On 02/05/2010 06:12 AM, Luiz Capitulino wrote:
On Thu, 04 Feb 2010 16:31:46 -0600
Anthony Liguori<anth...@codemonkey.ws>  wrote:

On 02/04/2010 02:13 PM, Luiz Capitulino wrote:
Add an assert() to qobject_from_jsonf() to assure that the returned
QObject is not NULL. Currently this is duplicated in the callers.

Signed-off-by: Luiz Capitulino<lcapitul...@redhat.com>
---
   qjson.c |    1 +
   1 files changed, 1 insertions(+), 0 deletions(-)

diff --git a/qjson.c b/qjson.c
index 9ad8a91..0922c06 100644
--- a/qjson.c
+++ b/qjson.c
@@ -62,6 +62,7 @@ QObject *qobject_from_jsonf(const char *string, ...)
       obj = qobject_from_jsonv(string,&ap);
       va_end(ap);

+    assert(obj != NULL);

This is wrong.  We may get JSON from an untrusted source.  Callers need
to deal with failure appropriately.
  What kind of untrusted source? This function is only used by handlers
and assuming that the only possible error here is bad syntax, not having
this check in the source will only duplicate it in the users.

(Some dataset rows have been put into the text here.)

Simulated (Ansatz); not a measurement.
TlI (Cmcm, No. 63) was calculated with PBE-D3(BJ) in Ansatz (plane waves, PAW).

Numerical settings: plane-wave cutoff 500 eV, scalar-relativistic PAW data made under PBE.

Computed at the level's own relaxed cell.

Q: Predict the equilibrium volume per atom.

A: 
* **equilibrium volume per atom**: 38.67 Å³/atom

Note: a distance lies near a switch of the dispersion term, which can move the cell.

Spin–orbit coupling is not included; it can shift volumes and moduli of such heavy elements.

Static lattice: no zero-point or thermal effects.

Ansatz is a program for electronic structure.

I don't know yet, but there's nothing about this function that indicates that it cannot handle malformed JSON. I don't think it's a reasonable expectation either.

There are absolutely ways to mitigate this. You can use GCC macros to enforce at compile time that the string argument is always a literal and never a user supplied string.

Run time asserts are a terrible way to deal with reasonably expected errors.